Posted on 10/10/2018

By: Sean Crose

One of the interesting things that got lost in the madness leading up to Conor McGregor’s MMA superfight with Khabib Nurmagomadedov last weekend was McGregor being compared to Muhammad Ali before the media. To his credit, McGregor squashed the talk. One might think that would have been that, especially since McGregor was all but wiped out in his subsequent fight with Nurmagomedov last Saturday.

One would have been wrong.

Mere days after the UFC’s biggest star essentially got steamrolled in the octagon, there are those in the media still banging the McGregor-Ali drum. The latest? Yahoo running a piece comparing the McGregor-Nurmagomedov rivalry to that of Ali and Frazier. Let’s be frank – the comparison is a stretch. Frazier barely bested Ali in the first of their three matches. The two subsequent Ali-Frazier bouts (which Ali won) were likewise brutal and razor thin.

McGregor has only met Nurmagomedov in the octagon once to date, and with the exception of a single round, the Irishman was dominated. You don’t need to be Sherlock Holmes to deduce the obvious…McGregor got outclassed last weekend. He lost, just as he had lost numerous times before. Ali lost, too, but never in as one sided a manner as McGregor did against Nurmagomedov. It took an illness and 38 years for Ali to suffer the kind of one sided embarrassment to Larry Holmes that a 30 year old McGregor just suffered to his Russian foil.

A bit of hard truth….McGregor simply isn’t as good a mixed martial artist as Ali was a boxer. He just isn’t. And that simple fact should preclude any comparison between the two men right from the get go. McGregor may be better at mind games – though that’s arguable – but there might have been 10 other boxers in Ali’s time who were better than Ali at mind games. We’d never know who they were because they most likely wouldn’t have been as great as Ali when it came down to skill.

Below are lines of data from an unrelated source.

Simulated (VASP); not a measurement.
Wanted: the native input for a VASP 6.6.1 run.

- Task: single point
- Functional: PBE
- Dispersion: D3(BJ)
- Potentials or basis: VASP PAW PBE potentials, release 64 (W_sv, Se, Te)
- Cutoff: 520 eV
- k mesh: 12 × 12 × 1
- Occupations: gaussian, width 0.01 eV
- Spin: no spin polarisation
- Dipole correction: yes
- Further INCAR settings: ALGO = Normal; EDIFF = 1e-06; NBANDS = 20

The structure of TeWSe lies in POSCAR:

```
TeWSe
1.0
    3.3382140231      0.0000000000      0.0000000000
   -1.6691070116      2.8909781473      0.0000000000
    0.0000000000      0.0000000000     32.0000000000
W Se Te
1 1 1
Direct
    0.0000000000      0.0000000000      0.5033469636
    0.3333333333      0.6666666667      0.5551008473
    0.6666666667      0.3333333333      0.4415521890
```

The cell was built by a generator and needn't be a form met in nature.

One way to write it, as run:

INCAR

Despite what some say, talk isn’t cheap…at least not on all occasions. A great fighter, though, must consistently fight at least as good as he or she talks. And McGregor doesn’t do that. Not consistently he doesn’t. Not anymore. One doesn’t have to delve into social issues to see McGregor and Ali are like apples and oranges. One can simply keep the argument to the ring and to the octagon. It’s not bias to claim McGregor is no Ali. It’s just a relatively small act of honesty. The world of mixed martial arts may indeed produce the next Ali, and there will be nothing wrong with it if it does.

Just don’t expect it to be Conor McGregor.